Use Case - shopping

The e-commerce, or shopping, use case is an example of an e-commerce site complete with sample data and a web front end to browse product data and reviews. To quick start the application, follow the instructions in the README in the sample app.

To browse the application, navigate to http://localhost:8080/site. This site is implemented through a custom request handler and is meant to be a simple example of creating a front end / middleware that sits in front of the Vespa back end. As such it is fairly independent of Vespa features, and the code is designed to be fairly easy to follow and as non-magical as possible. All the queries against Vespa are sent as HTTP requests, and the JSON results from Vespa are parsed and rendered.

This sample application is built around the Amazon product data set found at http://jmcauley.ucsd.edu/data/amazon/links.html. A small sample of this data is included in the sample application, and full data sets are available from the above site. This sample application contains scripts to convert from the data set format to Vespa format. These are the convert_meta.py and convert_reviews.py. See the README file for example of use.
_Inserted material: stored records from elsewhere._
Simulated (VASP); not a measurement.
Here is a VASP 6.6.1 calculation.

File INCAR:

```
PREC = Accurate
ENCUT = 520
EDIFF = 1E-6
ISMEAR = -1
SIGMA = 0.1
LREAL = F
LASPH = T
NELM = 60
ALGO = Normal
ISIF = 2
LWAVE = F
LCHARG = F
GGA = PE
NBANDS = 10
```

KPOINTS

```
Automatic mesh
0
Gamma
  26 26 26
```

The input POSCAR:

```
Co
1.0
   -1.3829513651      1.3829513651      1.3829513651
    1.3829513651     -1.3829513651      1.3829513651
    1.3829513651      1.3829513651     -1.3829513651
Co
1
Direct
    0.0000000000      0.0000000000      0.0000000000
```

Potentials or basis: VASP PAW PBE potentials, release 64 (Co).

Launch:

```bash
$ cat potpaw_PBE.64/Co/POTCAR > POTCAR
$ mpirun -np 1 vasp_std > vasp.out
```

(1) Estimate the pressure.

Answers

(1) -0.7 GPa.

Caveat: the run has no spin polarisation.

When feeding reviews, there is a custom document processor that intercepts document writes and updates the parent item with the review rating, so the aggregated review rating is kept stored with the item. This is more an example of a custom document processor than a recommended way to do this, as feeding the reviews more than once will result in inflated values. To do this correctly, one should probably calculate this offline so a re-feed does not cause unexpected results.

Highlighted features

  • Multiple document types

    Vespa models data as documents, which are configured in search definitions that defines how documents should be stored, indexed, ranked, and searched. In Vespa you can have multiple documents types, which can be defined in services.xml how these should be distributed around the content clusters. This application uses two document types that both are stored in the same content cluster: item and review. Search is done on items, but reviews refer to a single parent item and are rendered on the item page.

  • Custom document processor

    In Vespa you can set up custom document processors to perform any type of extra processing during document feeding. One example is to enrich the document with extra information, and another is to precalculate values of fields to avoid unnecessary computation during ranking. This application uses a document processor to intercept reviews and update the parent item’s review rating.

  • Custom handlers

    With Vespa you can set up general request handlers to handle any type of request. This example site is implemented with a single such request handler, SiteHandler which is set up in services.xml to be bound to /site. Note that this handler is for example purposes and is designed to be independent of Vespa. Most applications would serve this through a dedicated setup.

  • Custom configuration

    When creating custom components in Vespa, for instance document processors, searchers or handlers, one can use custom configuration to inject config parameters into the components. This involves defining a config definition (a .def file), which creates a config class. You can instantiate this class with data in services.xml and the resulting object is dependency injected to the component during construction. This application uses custom config to set up the Vespa host details for the handler.

  • Partial update

    With Vespa you can make changes to an existing document without submitting the full document. Examples are setting the value of a single field, adding elements to an array, or incrementing the value of a field without knowing the field value beforehand. This application contains an example of a partial update, in the voting of whether a review is helpful or not. The SiteHandler receives the request and the ReviewVote class sends a partial update to increment the up- or downvotes field.

  • Search using YQL

    In Vespa you search for documents using YQL. In this application, the classes responsible for retrieving data from Vespa (in the data package beneath the SiteHandler) set up the YQL queries which are used to query Vespa over HTTP.

  • Grouping

    Grouping is used to group various fields of query results together. For this application, many of the queries to Vespa include grouping requests. The home page uses grouping to dynamically extract the first 3 levels of categories from the stored items. The search page groups results matching the query into categories, brands, item rating and price ranges. The item page groups review ratings to construct the rating graph.

  • Rank profiles

    Rank profiles are profiles containing instructions on how to score documents for a given query. The most important part of rank profiles are the ranking expressions. The search definitions for the item and review document types contain different ranking profiles to sort or score the data.

  • Ranking functions

    Ranking functions are contained in ranking profiles and can be referenced as part of any ranking expression from either first phase, second phase or other functions.

Going forward, there are quite a few things one could add to this application to get a more functional site. One important thing is user handling, with features such as user profiles, recently viewed items, marking of favorites etc. Then one could use a custom searcher that retrieves the user profile, for instance based on a cookie, and uses the profile during search to personalize results. However, this is currently left as exercises for the reader.